The Twenty-third Sunday in Ordinary Time
9 September 2018 at Saint Peter the Apostle and St. Willian Churches in Naples, FL
Isaiah 35, 4-7 + Psalm 146 + James 2, 1-5 + Mark 7, 31-37
When you are different, people are afraid of you. If you’re blind, people step out of the way. If you are deaf few people will find a way to communicate with you. Moreover, some with a severe hearing deficit or with no hearing at all find it very difficult to speak, and so communication is difficult resulting in a great burden of isolation and often depression. These people suffer, not from hearing loss, because it isn’t painful. They suffer because they rarely get a chance to contribute to the community. They feel as though no one understands them, and many feel useless. The rest of us just feel sorry, but not Jesus Christ.
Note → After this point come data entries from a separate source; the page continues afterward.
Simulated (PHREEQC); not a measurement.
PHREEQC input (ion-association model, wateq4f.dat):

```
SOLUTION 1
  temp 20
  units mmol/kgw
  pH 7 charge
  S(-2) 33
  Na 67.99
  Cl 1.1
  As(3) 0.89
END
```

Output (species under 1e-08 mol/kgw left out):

This episode of Mark’s Gospel is not about a deaf man. It is about deafness, and the inability to hear; and with it therefore, the inability to speak. All of us suffer from some kind of impediment that keeps us from making full use of speech. Some are shy. Some are apathetic. Some are just insensitive or unaware of the silence because they are busy making noise with their opinions or tuning in only the sounds that make them comfortable and secure. We might call it, selective hearing. They have impediments that prevent them from hearing as well like prejudice, inattention, or simply a decision to just not listen. Be open is the command of Jesus, be open.
What seems at first like a typical miracle story might be much more. Almost every one of the miracles recorded in the Gospels are public events that happen out in the open in front of everyone. This time, Jesus takes the man off by himself to a private place. It is an intimate, personal story with intimate and personal details. Jesus touched that man. First Jesus touched his own mouth and then touched that man’s mouth. Then Jesus touched his ears, and I believe that in doing so Jesus touched his heart, and that touch made that man new.
We have to wonder what Jesus is saying to us in this Gospel, because the Word of God is alive among us. This is no old story from “back in the day.” We have to wonder about those nameless people who brought that man to Jesus. Perhaps there is the suggestion that we might be expected to lead someone to Christ, someone who is different. On the other hand, we might well be the ones who are deaf and do not speak, deaf to the silent cry of someone who is different, even deaf to the Word of God that calls us to repentance. We may be the ones who do not speak in the face of injustice or wrong-doing. We may be the one who feels so different burdened by isolation and depression. Whichever it is, our best hope and our prayer today is that Jesus will touch us. Hearing and speech are great gifts. But without a heart that is able to feel compassion, we will never use them well. It is only with the heart that we can listen rightly, and only with the heart that can speak kindly and justly. For this today, we must pray.